New student loan default rates show improvement for every college in the Lynchburg area.
Released at the end of September, Department of Education data shows that 10.8 percent of all student borrowers who began repaying their loans in 2015 defaulted after three years. That number is a slight improvement from the 11.5 percent default rate for the 2014 cohort.
Locally, schools ascribe the success to better student loan counseling and job placement.
“Virginia University of Lynchburg has been putting a lot of initiative and effort into lowering and maintaining an acceptable Cohort Default Rate. Our [fiscal year 2015] official rate and FY16 draft rates are both below 30 percent which is a testament to the work that is being put in,” VUL Financial Aid Director Romena Morgan said in part of an emailed statement.
At 25.5 percent, VUL has the highest local default rate, though that number is down from 33.6 percent for the 2014 cohort and 35.5 percent for the 2013 cohort of student borrowers.

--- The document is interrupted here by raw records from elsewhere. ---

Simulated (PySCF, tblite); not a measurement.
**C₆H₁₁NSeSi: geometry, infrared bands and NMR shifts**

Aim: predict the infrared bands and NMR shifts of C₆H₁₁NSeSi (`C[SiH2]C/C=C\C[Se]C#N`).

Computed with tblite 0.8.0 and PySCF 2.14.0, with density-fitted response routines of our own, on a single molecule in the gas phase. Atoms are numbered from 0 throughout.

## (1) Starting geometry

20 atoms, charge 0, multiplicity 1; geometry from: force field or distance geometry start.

Colleges can be penalized for default rates over 30 percent for three straight years, or if the default rate spikes to 40 percent in a single year. Penalties include stricter fiscal accountability and greater federal oversight, and even the suspension of federal financial aid in extreme cases.
Morgan said strategies to lower default rates include “informative exit counseling” with VUL graduates and financial advising sessions “that all students are required to attend, to ensure all of our students are well aware of the responsibilities of student loans and to practice responsible borrowing to help reduce the amount of debt accrued by graduation.”
While loan counseling is legally required for all colleges, financial advising sessions are not.
Students also have access to iGrad, an online financial literacy platform, which includes tools, courses and video tutorials to help borrowers manage money and student loans.
Central Virginia Community College has the second highest local student loan default rate at 17.8 percent, an improvement from 21.4 percent for 2014 and 19.4 percent for 2013.
Michael Farris, CVCC dean of enrollment management, described the default rate as stable and said the college is adding staff to its Financial Aid Office to inform and support borrowers.
For the 2015 cohort, the Liberty University student loan default rate is 9.2 percent; down from 9.7 percent for student borrowers entering repayment in 2014, and 9.9 percent for 2013.
Despite repeated requests, Liberty did not provide comment on student loan default rates.
For Randolph College, the 2015 cohort defaulted at 6.3 percent, which is down from 8.4 percent in 2014, though slightly higher than the 5.4 percent of borrowers who defaulted in 2013.
Beyond the typical loan counseling, RC informs graduates of the companies servicing loans to help them enter repayment and also reaches out to students who leave without graduating.
“Those are the ones who sometimes slip through the cracks,” said Ryan McNamara, director of financial aid at Randolph.
The University of Lynchburg student loan default rate for the 2015 cohort is 4 percent, the lowest in recent years compared to 6.1 percent in 2014 and 4.8 percent in 2013.
UL Associate Director of Financial Aid Michelle Davis said university strategies include using delinquent borrower lists to contact those nearing default. Student borrowers go into default when they do not make a loan payment for more than 270 days.
She added financial literacy information is provided “to help students manage loan debt and understand repayment options.”
The lowest default rate in the region belongs to Sweet Briar College at 3.1 percent. That number slipped from 3.7 percent for the 2014 cohort; the 2013 default rate was 1.2 percent.
A Sweet Briar official attributed that number to strong employment rates for graduates.
“Because loans are paid out over an extended period of time, and graduates move in and out of employment, it’s difficult to prove a direct correlation but, in general, a high job placement rate does equal a better ability to pay,” Barbara Watts, SBC director of career services, wrote via email. “At Sweet Briar, we survey alumnae six months after graduation and consistently 90 percent or more are employed or in graduate school. Even better, 100 percent of our engineering graduates are employed or in graduate school within three months.”
Financial aid directors warn that defaulting isn’t just harmful to institutions, but also borrowers, warning of negative consequences for credit scores and financial standing.
“Understanding what default actually means and how it hurts your credit is one of the important things students do need to understand,” McNamara said.
According to the Department of Education website, defaulting on student loans eliminates eligibility for federal student aid in the future, can result in garnishment to earnings and tax returns, may lead to court costs when loan servicers attempt to collect, can affect the ability to “purchase or sell assets such as real estate” is damaging to credit scores and more.